Weather Matters With Matthews (11/21/21): What is a nocturnal inversion, and what makes it useful to forecasters?

Weather Wisdom

Hello and welcome to another episode of “Weather Matters With Matthews.” Today I will talk about a weather feature that typically happens in the morning and when the temperature just above the surface increases with height rather than decreases. This feature is called a nocturnal inversion, or a radiation inversion.

On a clear and calm night, a nocturnal inversion forms when the ground cools after the sun sets. This happens because the ground emits more solar radiation than it absorbs. In other words, the temperature of the ground lowers because it lets loose radiation it received from the sun during the day. This emitted radiation keeps the air above the surface warm. Therefore, the temperature increases for a little while as you go up in altitude.

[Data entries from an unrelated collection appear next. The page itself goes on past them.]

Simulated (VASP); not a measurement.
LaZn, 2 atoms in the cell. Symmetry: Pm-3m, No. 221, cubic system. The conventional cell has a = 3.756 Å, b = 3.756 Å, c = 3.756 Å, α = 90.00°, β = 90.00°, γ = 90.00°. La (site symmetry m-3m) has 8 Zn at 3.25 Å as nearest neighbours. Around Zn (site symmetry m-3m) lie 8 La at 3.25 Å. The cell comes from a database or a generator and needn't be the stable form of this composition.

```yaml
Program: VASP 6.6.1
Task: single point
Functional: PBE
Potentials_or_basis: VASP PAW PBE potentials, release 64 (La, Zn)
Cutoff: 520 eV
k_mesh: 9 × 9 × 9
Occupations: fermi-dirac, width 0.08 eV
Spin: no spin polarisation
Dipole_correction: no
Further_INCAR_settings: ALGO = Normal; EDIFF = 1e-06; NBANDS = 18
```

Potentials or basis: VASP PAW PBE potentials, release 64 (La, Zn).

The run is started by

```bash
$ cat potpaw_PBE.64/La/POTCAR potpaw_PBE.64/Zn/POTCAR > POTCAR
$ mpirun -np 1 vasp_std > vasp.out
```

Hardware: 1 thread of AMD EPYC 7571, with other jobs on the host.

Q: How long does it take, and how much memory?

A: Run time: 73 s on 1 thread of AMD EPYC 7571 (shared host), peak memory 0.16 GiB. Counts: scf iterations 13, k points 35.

As forecasters, a nocturnal inversion can help us indicate if fog or frost will form at or near the surface. The inversion acts like a lid, which traps rising pockets of air near the surface. When these pockets of air drop down to a temperature below the dew point temperature on a clear and calm night, condensation occurs, and fog will form in between the surface and the top of the inversion. Frost can also be determined from a nocturnal inversion, much like the frost seen this past weekend. The surface temperature can be below freezing even if the temperature on your weather app says it is above freezing. Therefore, frost can likely form despite the air temperature recorded.
To recap, a nocturnal inversion forms when the ground cools overnight. The ground emits radiation which keeps the air close to the ground warmer than the surface. The presence of a nocturnal inversion can help forecasters determine if fog or frost will form overnight.